A political reading list

This list used to live in a much-forwarded email, but after 2 different people (a community organizer working for immigrants’ rights in the South Bay and a shiny new scheduler for a member of Congress) asked for it this week, I decided to share it in a more public space.

I have had the privilege of staffing some pretty cool people, but back in 2014 I was looking at my first staffing job and had no idea how to be good at it. So I stress-texted one of my friends from DC who had been a staffer on the Hill.

He told me that the best staffers in our country’s history had staffed our presidents, so I should read presidential biographies, look for how their staff helped them, and then do that.
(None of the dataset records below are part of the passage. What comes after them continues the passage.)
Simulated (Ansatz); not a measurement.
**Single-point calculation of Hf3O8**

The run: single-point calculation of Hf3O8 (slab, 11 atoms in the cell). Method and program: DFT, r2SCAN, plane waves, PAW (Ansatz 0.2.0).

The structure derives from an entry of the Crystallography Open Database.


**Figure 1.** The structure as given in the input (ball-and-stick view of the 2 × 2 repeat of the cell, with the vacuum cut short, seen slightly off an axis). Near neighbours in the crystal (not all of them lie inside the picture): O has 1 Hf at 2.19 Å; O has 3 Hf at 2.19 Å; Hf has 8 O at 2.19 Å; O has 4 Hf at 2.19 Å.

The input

The ~15 biographies he gave me to read (and that I read in my first few months as a staffer on my evenings in my tiny rental room in Olympia or listened to on my long drives home to Seattle at the end of the week) are the core of this list. I’ve also added political memoirs that have come-out since then.

The rest of the list are books that help staffers understand where people who are not like them are coming from — because one of the joys of public service is helping people who are not like you. These books give me frameworks, new languages, social and historical contexts; probably the simples description of what these books give me is humility, the knowledge that there are worlds to which I have never been and others call home, and my job is to listen to them and try to build bridges between our worlds. I’m an omnivorous reader, so I take that lesson from fiction, poetry, comics, essays and fairytales.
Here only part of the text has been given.